Tel Aviv’s LaNua Project jumped eight spots in the rankings this week, after confirmation from UCAIR rankings that the project’s computing centers had finished their first datasets and begun to issue directives to project base stations. Project lead Moishe Levy commented on the importance of practical AI-assisted transportation in the city; “Tel Aviv is a complicated place, the result of years of villages and communities growing together from patchwork suburbs to a unified whole. It’s a city of young people, who are always on the go. Being able to implement real solutions to help them get where they need to be is more than a high goal, it’s a day-to-day necessity.”
San Francisco’s understated Health4All team slowly crept up the rankings as well, thanks to a public data-gathering program that WCAIR judging staff called “remarkable” in its efficiency and organizational scope. The H4 team hopes to have more than 60% of the population of San Francisco surveyed by the end of the project, and by the end of this week had already surpassed 10%.
Weekly Spotlight
Municipal Harbor Regeneration Project, Phase 2: The harbour of Sydney, Australia, with its magnificent bridge and world-renowned Opera House, is a center for trade, tourism, and ecology. Long damaged by traffic and overfishing, in the past decades the City of Sydney has enacted new regeneration programs to safeguard the harbor’s biodiversity and integrity for its citizens. This multi-disciplinary program combines AI analysis of current patterns, bathymetry data, boat traffic, and other human impacts in order to construct a functional virtual model of Sydney Harbour as a jumping-off point for future regeneration projects.

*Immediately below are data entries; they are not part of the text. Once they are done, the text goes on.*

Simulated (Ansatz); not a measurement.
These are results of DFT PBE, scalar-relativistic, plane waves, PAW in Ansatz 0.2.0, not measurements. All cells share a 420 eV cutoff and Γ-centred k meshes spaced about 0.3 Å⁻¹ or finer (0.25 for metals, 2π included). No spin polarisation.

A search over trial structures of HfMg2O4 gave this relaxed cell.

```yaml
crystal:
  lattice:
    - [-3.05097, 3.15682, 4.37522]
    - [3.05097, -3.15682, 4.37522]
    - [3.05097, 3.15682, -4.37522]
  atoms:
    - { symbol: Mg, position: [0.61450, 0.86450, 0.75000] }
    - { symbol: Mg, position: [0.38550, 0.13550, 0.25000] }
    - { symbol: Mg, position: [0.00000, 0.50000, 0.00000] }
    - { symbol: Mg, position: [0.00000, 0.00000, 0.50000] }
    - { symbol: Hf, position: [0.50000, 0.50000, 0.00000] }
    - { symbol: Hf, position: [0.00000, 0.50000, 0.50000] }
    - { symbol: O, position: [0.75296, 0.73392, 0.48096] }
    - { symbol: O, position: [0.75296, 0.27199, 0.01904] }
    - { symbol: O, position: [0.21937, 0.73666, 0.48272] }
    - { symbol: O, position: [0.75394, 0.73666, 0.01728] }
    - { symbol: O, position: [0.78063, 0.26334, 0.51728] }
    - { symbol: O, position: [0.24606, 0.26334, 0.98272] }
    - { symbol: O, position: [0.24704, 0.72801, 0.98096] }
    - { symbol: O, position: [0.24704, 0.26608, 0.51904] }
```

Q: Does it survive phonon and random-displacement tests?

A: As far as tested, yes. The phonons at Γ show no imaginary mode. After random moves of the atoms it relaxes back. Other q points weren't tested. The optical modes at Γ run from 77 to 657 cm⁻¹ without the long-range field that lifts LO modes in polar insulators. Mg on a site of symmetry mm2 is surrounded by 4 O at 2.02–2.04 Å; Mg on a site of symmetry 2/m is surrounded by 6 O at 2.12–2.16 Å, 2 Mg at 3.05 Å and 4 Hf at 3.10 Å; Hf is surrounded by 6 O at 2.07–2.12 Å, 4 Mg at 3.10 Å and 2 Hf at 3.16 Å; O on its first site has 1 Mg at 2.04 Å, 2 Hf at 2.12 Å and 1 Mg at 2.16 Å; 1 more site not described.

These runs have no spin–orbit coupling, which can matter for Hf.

Seonbaecar Joint Municipal Self-Driving Car Pilot Project: As home to many of Korea’s tech giants, Seoul is no stranger to self-driving car research. Seonbaecar uses donated prototypes from several of the country’s auto manufacturers in combination with a crowd-sourced ridesharing program to generate predictive AI models of how self-driving cars might be used to supplement Seoul’s pre-existing public-transit options. By creating new dedicated self-driving lanes that intermingle with transit corridors, the project aims to get Seoulites to their destinations faster, more comfortably and with less of an environmental impact than ever before.